You are my inheritance O Lord.” This response from Psalm 16, in one breath, affirms an omnipotent, all-loving God as a familial treasure, passed down to every generation of the Church from age to age. As I listened to this response as it was sung this past Sunday, I recalled my own parents and grandparents, along with the countless known and unknown sacrifices they have made to pass on the gift of my faith. Reflecting on the loyal beauty of the faith of my elders led to wonder at the intricate cycle of human life and how diverse generations complete the entirety of a family circle, a family who holds the inheritance of faith as a cherished gift.
On the day of my first communion many years ago, the best gift I received was from my maternal grandfather. It was a tattered old prayer card of St. Therese the Little Flower which he had received on his first communion day in 1947. On the back was a note in faded blue ink from my grandfather’s religious teacher and a fresher note below addressed to me from my grandparents. My grandfather gave me this gift on one condition, that I show him this same prayer card when he was on his deathbed. With innocent eagerness, I consented to this promise and have since cherished this delicate relic of the past.
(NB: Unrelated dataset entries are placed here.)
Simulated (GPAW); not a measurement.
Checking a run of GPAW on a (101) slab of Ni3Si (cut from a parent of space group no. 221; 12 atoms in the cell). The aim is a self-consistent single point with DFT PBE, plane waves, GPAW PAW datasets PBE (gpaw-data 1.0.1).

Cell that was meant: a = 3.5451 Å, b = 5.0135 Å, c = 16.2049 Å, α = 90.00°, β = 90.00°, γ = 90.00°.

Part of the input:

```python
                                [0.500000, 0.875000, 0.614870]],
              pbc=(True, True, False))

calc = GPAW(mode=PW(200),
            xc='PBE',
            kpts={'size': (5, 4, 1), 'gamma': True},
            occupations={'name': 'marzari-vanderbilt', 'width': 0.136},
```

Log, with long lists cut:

Thinking back on this exchange, I realize now how significant this promise was to my grandfather, who still lives today. It is a symbol of the inheritance of faith that he has passed on to me through my parents. I recognize more clearly now how important it is for him to know, especially near the end of his days, that he can rest with the surety that his gift of faith has been cherished.
Since I was young, all my grandparents have stood as living emblems of a faith well cultivated and preserved. Their wisdom, experience, stories, and humble gratitude have been constant models of the ancient faith born centuries ago which they have preserved through the sacrifice of familial love.
My maternal grandparents have lived with us for many years since they have gotten older and I have been graced to watch in particular the unique friendships which my young siblings have with them. They have lived with us through the births of the two youngest children in my family and I have always regarded this as partially explanatory of their close friendship with the younger two. They have had the opportunity to witness and experience the first moments and wonders of life for their youngest grandchildren. As the years go on, I have continued to watch their relationship flourish; my grandmother and youngest sister color together, garden, and share each other’s companionship as dear friends. Their youth and age work together in harmony to balance the cycle of development and match inexperience with wisdom and old age with the energy of youth.
My grandparents live out in the fullest way the gospel words, “Let the children come to me.” There is nothing they love more than to be physically and emotionally loved by young children and they can deny them nothing save severity or harshness. Sharing their lives and experience with the future of their family validates their own lives as stories to be reflected upon. As children give grandparents hope for the future, grandparents in turn instill in young hearts the sacredness of the past. Both ages share humility in their vulnerable developmental stages and an awe for simple beauty and newfound love. Grandparents are inclined towards reflection, while children are just beginning to develop self-awareness. These stages of life dovetail to complete the other’s needs.
As the generations of a family function to each fulfill the lack of the other, so the family of the Church functions by this same principle. Every feast day which remembers the saints of the past feeds the saints of the future. Every single vocation affects every other within the church militant and communion of saints. Despite scandal, sin and corruption, Catholics of every age can rest on the surety of a faith that has been preserved for ages, and they rely on the saints of the past as the fountain of their hope.
The selflessness that results from relationships between children and elderly adults feeds needs on both sides and represents the solidarity upon which the family of the Church rests. As a child needs to be held, a mother or grandmother needs to be comforted by her child’s desire for her care. While children require many wants, they call adults to a higher vocation of humble service and sometimes thankless love while fueling them with eagerness and vivacity. And as children nourish adults, so the young beauty of faith that springs from Baptism fuels the ancient flame lit by Christ long ago.
As my grandfather kept his faith alive and symbolically handed it on to me on the day of my First Communion through a tattered prayer card, I will in turn pass this inheritance of faith on to my grandchildren and inspire them to keep alive the blaze which has fed the Church through the ages.